From past experience, you know that before you commit your changes, you want to make sure that they will work in a clean build. A clean build attempts to restore the source code to what it looked like when you first obtained it, except for any changes that you've made to the source files. A clean build does this by removing all the generated files, both generated source code and generated executable files. The reason that there are both clean and virgin build states is that not all clean builds really do restore the build to a virgin state. One easy way this difference can appear is when dependencies change, and the last versions of generated files (which no longer need to be built) still continue to exist. Another way is that some build tools leave droppings, small files scattered all over the source tree to maintain information about the state of the build; these droppings don't exist in virgin builds.

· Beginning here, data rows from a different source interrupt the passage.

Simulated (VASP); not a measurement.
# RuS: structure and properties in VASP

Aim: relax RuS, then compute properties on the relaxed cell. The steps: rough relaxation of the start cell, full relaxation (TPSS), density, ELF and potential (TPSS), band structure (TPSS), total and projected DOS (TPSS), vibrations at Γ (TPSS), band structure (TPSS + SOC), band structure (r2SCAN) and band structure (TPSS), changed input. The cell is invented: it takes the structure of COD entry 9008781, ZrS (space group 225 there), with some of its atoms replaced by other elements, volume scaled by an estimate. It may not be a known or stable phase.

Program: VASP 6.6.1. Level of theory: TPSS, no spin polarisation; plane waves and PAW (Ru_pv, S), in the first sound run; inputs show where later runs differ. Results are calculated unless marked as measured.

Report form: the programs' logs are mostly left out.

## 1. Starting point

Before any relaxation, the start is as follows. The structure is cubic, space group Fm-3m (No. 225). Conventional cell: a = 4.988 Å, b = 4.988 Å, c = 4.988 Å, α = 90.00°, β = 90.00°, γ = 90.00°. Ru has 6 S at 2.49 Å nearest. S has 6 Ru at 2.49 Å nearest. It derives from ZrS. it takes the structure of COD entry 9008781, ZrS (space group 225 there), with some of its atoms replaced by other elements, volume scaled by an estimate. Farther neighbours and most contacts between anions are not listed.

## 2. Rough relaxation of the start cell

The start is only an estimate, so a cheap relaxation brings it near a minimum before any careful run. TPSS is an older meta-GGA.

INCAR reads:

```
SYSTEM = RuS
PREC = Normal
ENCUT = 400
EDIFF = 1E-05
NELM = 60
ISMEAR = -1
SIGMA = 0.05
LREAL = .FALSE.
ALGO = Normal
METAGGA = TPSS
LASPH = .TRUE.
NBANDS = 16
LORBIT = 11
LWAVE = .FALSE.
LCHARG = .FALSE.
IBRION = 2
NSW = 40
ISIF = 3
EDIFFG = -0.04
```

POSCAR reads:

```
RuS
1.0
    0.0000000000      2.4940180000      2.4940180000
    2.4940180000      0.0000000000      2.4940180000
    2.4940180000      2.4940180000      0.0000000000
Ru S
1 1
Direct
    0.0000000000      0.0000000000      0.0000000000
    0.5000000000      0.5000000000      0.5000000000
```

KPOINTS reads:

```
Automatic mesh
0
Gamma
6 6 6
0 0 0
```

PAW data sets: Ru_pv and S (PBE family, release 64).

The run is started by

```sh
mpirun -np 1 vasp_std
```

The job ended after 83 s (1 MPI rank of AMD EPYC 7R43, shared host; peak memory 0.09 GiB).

This time, you didn't interrupt your build tool in any way, so you never entered the other kind of build state, the interrupted build. This state, which is often quietly assumed to be the same as the changed build state, occurs when the build tool was in the middle of execution but was stopped somehow. Some tools can leave half-written or inconsistent sets of files in this case. As noted earlier, shell scripts that are executed as part of a build are particularly susceptible to creating this build state in their generated files. Programs that generate source code files are also vulnerable. Even compilers can leave incomplete object files if they are interrupted at just the wrong moment. Interrupted builds can produce very odd errors with build tools. Luckily, a virgin build will usually make things work again, but that does take time. The better approach is to make sure that generators and scripts clean up before and after themselves; also, such scripts should never assume that they ran to completion the last time they were run.